A 64-bit int I would call a long long, as in the following declarion
I'm dying to use someday:

long long ago; /* in a galaxy far far away. */

> 
> > For example, a 4D file with 2000 records, each of size 100x100x100,
> > would have a total size of about 2GB, the maximum now available under
> > 32-bit netcdf-3.x.
> 
> Just to clarify something not related to your benchmarking, if you are
> discussing float or int data, you need another factor of 4, so the
> above would be a total size of about 8GB.  That's OK, because the

Duh! I knew I was making a stupid mistake there somewhere!

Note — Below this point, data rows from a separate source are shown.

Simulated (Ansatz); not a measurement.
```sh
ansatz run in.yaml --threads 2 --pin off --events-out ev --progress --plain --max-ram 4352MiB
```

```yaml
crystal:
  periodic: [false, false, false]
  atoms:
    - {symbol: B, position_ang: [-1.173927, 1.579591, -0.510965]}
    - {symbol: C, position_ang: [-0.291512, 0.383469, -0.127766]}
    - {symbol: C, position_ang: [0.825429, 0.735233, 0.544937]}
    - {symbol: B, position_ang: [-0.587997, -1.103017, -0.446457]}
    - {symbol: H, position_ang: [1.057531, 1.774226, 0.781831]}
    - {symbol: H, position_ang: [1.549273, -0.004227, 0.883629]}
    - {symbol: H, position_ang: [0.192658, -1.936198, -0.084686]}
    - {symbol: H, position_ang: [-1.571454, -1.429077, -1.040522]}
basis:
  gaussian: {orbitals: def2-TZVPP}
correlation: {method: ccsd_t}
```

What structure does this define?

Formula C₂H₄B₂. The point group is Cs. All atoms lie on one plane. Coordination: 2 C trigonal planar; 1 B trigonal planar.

> netCDF-3.x 32-bit limit on offset size within a record does not limit
> the number of records, so you can write an 80 GB netCDF file, for
> example, using 20000 records, each with 100x100x100 floats.  This
> assumes you are writing to a file system that supports large files.
> The C and Fortran Users Guides currently incorrectly state that
> netCDF files are limited to 2 Gbytes in size, but that is corrected in
> the Fortran-90 Users Guide and in the FAQ "Is it possible to create
> netCDF files larger than 2 Gbytes?":
> 
>   http://www.unidata.ucar.edu/packages/netcdf/faq.html#lfs

Interesting! I didn't actually know that.

Ed